Hamtramck Sweeps Top Spots In ESD Home Design Contest

SOUTHFIELD — Three teams from Hamtramck High School swept the top three spots Thursday in The Engineering Society of Detroit’s Engineering SMArT Michigan competition, held at Lawrence Technological University.

A total of 20 members of the top four finalist teams received $30,000 scholarship offers from Lawrence Technological University at the event.

The winning team, “Energy Is Everything,” designed an efficient home that featured a wide variety of energy-saving features, from advanced lighting and energy controls to renewable materials and exterior plantings.

In second place was Hamtramck High’s “That One Green Team,” which designed a home that featured solar photovoltaics for power, permeable pavement to minimize stormwater runoff, renewable materials, skylights that let natural light into the house, and a vegetable garden.

Finishing third was Hamtramck’s “Team Lightnetics,” whose home featured LED lighting, occupancy-sensing light switches, and heavy use of renewable materials.

Oak Park High School’s “Team College Bound” took fourth place. In all, 17 teams from eight high schools participated.

Other participating high schools included Central Collegiate Academy of Detroit, Cody High School’s Detroit Institute of Technology, Denby High School in Detroit, Melvindale High School, Osborn Collegiate Academy of Mathematics, Science and Technology of Detroit, and Southfield Regional Academic Campus.

Launched in 2012 in partnership with the United Way for Southeastern Michigan, Engineering SMArT Detroit gives high school students the opportunity to apply science, engineering and technology in real life situations — and find out first-hand how those core subjects can have a direct impact on people’s lives. The event’s name is an acronym for Science, Mathematics, Architecture and Technology.

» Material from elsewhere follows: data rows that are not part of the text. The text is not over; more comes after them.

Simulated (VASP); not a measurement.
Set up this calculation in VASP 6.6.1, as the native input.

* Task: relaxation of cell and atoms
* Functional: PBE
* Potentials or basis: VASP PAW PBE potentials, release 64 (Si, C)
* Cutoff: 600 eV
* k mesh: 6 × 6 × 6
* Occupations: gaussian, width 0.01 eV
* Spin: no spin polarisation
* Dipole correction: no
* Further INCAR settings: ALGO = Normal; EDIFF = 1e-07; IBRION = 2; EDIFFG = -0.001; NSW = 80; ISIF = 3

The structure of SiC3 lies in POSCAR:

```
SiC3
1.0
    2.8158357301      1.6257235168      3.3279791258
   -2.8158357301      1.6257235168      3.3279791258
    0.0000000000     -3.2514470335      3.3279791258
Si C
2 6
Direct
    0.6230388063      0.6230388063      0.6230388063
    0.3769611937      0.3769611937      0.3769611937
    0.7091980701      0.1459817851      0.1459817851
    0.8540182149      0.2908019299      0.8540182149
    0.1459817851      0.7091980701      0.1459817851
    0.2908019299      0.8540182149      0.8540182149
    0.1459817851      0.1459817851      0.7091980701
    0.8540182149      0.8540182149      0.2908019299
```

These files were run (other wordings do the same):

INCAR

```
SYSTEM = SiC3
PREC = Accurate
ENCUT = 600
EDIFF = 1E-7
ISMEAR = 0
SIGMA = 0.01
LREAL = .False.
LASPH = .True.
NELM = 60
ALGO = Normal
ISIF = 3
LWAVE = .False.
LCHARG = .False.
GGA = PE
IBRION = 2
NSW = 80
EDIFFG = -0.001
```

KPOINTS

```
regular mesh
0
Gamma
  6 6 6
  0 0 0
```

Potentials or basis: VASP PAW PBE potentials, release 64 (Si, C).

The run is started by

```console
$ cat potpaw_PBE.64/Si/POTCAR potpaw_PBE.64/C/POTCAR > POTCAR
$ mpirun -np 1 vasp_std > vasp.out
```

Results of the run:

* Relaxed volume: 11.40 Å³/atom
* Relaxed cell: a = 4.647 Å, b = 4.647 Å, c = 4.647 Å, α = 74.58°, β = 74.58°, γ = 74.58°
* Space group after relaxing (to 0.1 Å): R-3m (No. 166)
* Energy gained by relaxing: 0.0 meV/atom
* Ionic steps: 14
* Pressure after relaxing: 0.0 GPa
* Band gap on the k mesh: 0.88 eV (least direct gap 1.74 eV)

The student teams research and design an energy efficient home by drawing architectural designs and writing an essay on their engineering design experiences throughout the semester. The teams then give an oral presentation on their design to judges who are professionals in architecture and engineering.

Students learn about energy efficiency, home construction and architecture. And in preparing for the competition, students gain valuable skills in time management, public speaking and presentation.

Dozens of volunteer engineer mentors worked with the 17 participating teams to help them understand energy concepts like environmental challenges, the electrical grid, alternative energies and energy efficient building materials, as well as how to do architectural drawings to scale. Students also got to take field trips, including one to the Smart House at DTE Energy Headquarters. Dozens more volunteer engineer judges with expertise in energy and building systems spent Thursday morning winnowing the entries down to the four finalists, using a scoring rubric developed by ESD volunteers.

The competition, the first of its kind in Michigan, expands on ESD’s successful tradition of supporting youth education in engineering. The ultimate goal is to expand the competition throughout Michigan.

Engineering SMArT Michigan seeks to help solve a serious problem in Michigan and across the country – a critical shortage of engineers and related technical professionals. Experts predict that 80 percent of the jobs that will be created over the next 10 years will require some form of post-secondary STEM education. And urban areas supply far fewer students to engineering schools than other geographic areas, mostly due to lack of exposure to career opportunities.

The event is funded by the United Way for Southeastern Michigan. Sponsors this year were the automotive supplier Denso, FirstMerit Bank, Lawrence Technological University, Mr. Rooter plumbing, and the engineering firm Parsons Brinckerhoff.